Today is March 20

The day I got married wasn’t the important day.

Or maybe the better word is “revelatory,” because I do believe that making a permanent promise is important. But cautious persons like yours truly don’t make permanent promises without a lot of advance work. My wedding day felt just-right, the appropriate result of the work we’d put in.

My engagement day felt like the appropriate result of the work we’d put in. (Despite being very funny and, um, we’ll call it ‘non-traditional.’)

Revelatory was the night I sat on the slate-blue sofa in his apartment, only 9 pm on a Saturday, spinning a story out of a truly ridiculous blind date gone breathtakingly awry, all well before 9 o’clock. As I’m drawing out the details (the date who barely speaks to me, the set-er-upper friend who pulls me to the bathroom for a Mall Rats makeover), another place in my brain squints, asks:

How is it that you’re dishing about a date to this man? This man you’re dating? That you’re also spending your unallocated time with?

Maybe you should stop bothering to go out with other guys if you’re just going to end up on his sofa saying, “Eh, the band was all right, but you wouldn’t’ve liked the food.” 

That was the first revelation. Sixteen months before the wedding.

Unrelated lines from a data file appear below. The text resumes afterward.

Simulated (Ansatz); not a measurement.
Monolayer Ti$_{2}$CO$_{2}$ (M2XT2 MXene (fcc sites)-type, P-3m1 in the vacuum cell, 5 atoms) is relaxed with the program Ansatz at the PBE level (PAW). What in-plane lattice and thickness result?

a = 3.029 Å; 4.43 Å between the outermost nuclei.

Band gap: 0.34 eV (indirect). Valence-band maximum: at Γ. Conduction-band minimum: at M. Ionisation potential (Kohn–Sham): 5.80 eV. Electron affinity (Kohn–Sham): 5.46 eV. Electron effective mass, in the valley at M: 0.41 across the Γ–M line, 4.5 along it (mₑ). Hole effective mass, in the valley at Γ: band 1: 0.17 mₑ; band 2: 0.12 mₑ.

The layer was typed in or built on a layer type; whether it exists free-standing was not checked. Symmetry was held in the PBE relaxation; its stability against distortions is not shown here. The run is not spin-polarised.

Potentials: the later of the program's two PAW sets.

The second? I don’t remember the timing. I remember its quality. I assume being hit by lightning has a similar effect.

When I am with this man, I quit buzzing. The anxious hum that fills my brain is gone. I don’t calculate, assess, step outside myself to see how ‘things’ are going. I just Am.

When I’m with him, I’m more myself than I’ve ever been. This must be what unconditional feels like.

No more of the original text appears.